I liked this book better before I read it — the distinguished black cover, with its thought-provoking illustration: the profile of a man’s head, in white, with a smaller, multicolored profile inside, superimposed by a black labyrinth. It’s all so perfectly 1958 (the year The Undiscovered Self — a delighting title! — was released)! But the book itself is basically an acidulous, slightly paranoid attack on Communism, tinged with a faint apology for Jung’s onetime support of the Nazis.
In 1958, Science and Progress were unstoppable, creating a monolithic state. Opening the book at random:
Whereas the man of today can easily think about and understand all the "truths" dished out to him by the State, his understanding of religion is made considerably more difficult owing to the lack of explanations.
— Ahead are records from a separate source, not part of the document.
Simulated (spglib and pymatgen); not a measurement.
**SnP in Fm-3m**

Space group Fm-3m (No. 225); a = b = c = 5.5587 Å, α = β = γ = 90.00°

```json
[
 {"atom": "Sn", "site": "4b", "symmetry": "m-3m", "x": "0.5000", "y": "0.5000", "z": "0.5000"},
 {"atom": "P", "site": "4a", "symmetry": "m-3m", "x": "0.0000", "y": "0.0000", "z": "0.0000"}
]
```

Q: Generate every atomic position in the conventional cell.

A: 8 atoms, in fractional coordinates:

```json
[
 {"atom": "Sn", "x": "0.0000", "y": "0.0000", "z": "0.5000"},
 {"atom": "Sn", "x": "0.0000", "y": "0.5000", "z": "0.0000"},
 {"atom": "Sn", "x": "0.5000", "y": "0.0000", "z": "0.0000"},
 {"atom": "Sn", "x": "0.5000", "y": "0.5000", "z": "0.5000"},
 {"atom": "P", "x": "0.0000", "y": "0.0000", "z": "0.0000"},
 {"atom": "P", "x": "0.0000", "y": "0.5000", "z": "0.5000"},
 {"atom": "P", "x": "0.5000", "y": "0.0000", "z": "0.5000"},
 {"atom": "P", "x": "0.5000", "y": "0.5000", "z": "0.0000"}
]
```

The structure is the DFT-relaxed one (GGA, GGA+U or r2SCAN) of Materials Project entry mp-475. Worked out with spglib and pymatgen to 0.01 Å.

You can thank R.F.C. Hull for that flat-footed translation — or possibly the aging Carl Jung for the prose itself. (He died in 1961.) Incidentally, that passage I just quoted was highlighted in blue by the nameless previous owner of my copy (a nice Mentor paperback). This highlighting fool got started on the very first page, when the book is described, under the headline "Prescription for Salvation." She (or he) underlined:
Dr. Jung affirmed that the survival of our civilization might well depend upon closing the widening gulf between the conscious and unconscious aspects of the human psyche.
The problem is that — as that first, random quotation implied — the "unconscious" turns out to basically mean Christianity.
Jung was not much of a prophet. Ten years after this book, the vast and monolithic state began to wither, replaced by niche-marketing, Hippies, libertarian Republicans and Jesus freaks. The Age of Ideology was over, replaced by the Age of Entrepreneurial Snack Bars. No longer was this passage true:
The bigger the crowd the more negligible the individual becomes. But if the individual, overwhelmed by the sense of his own puniness and impotence, should feel that his life has lost its meaning — which, after all, is not identical with public welfare and higher standards of living — then he is already on the road to State slavery and, without knowing or wanting it, has become its proselyte.
Farewell, State slavery! Hello, Starbucks!